Hacker News new | ask | show | jobs
by rryan 1613 days ago
> No one at Google is responsible for these half baked and largely irrelevant widgets or wants to stake their career fixing them.

You're just ... wrong about this. There's an entire team of dozens of people (maybe hundreds now) focusing on this specific web answer feature. I personally worked on the team (not this feature, though).

I don't understand why people say things they know nothing about.

5 comments

I think it largely stems from this very popular comment from a couple of years ago: https://news.ycombinator.com/item?id=19553840 From an external point of view certainly seems to explain a lot of Google's issues with the stagnation and death of many of it's products.

The fact that there have been plenty of other comments from Googlers to back it up since shows that, in some parts of Google at least, there's a grain of truth there. It might not be the whole story, many teams might be proud of their part, and many Googlers may not be focusing on promition and shiny new things, but that doesn't really matter to Google's users. What we see has been plenty of Google products being killed off, or left to rot. Now even Search has people complaining about it. Startups are getting traction competing against it. A decade ago that would have been unthinkable.

If you're right and teams in Google do actually care about the older, less shiny things they build then Google has a significant brand and reputation problem. If you're wrong then Google has a massive engineering culture problem. Either way, Google has a problem.

I think people say this because some problems stick out like a sore thumb and stay that way for months if not years. The line of inference is that there must be no incentive inside the company to fix them.
Isn't this just the software engineering equivalent of the fundamental attribution problem? My backlog is long because I have important stuff(TM) to address, whereas their backlog is sign of dysfunction.
> I don't understand why people say things they know nothing about.

Well, in all honesty I wonder how this exact same thing when reading the "answers".

I'm having visuals of someone repeatedly trying to throw something and missing the wall entirely.

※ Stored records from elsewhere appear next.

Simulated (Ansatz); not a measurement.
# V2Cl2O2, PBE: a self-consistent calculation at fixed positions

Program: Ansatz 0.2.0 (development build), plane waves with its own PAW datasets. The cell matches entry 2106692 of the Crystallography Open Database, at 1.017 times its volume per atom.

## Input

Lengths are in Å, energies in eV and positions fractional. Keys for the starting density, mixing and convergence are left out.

Lets examine the original product implemented in wetware:

http://answers.google.com/answers/index.html

> "At the bottom of every question page we provide a link to answers-support@google.com. We encourage you to use this link whenever you see questionable content posted to the site. In your email, please provide information about the question, its ID number, and the reason you find the content questionable."

This one went through the wall!

You have no further questions.

And yet despite all of those people, the quality is bad and seems to get worse. A startup seems to be outcompeting them.

Sometimes industries or teams have effectively negative value, or their preconceived notions about how something works based on teachings from their field is wrong. This is the case for chiropractors (the whole field is useless / a net negative), vs back doctors.

We see this happening today with Google moving away from traditional and high quality techniques like direct keyword ranking, bm25, and pagerank and move towards lower quality methods based on hype such as BERT/other "semantic search" based on LMs, query rewriting, and using these dense vectors directly in pagerank (and this degrading it).

The amazing power of language models in certain domains (text generation) has unfortunately caused a proliferation of them in a place where they are still pretty bad (information retrieval and search).

Google is full of search chiropractors when they need search back doctors.

Instant answers is terrible, its someone’s interpretation of something rather then letter me decide.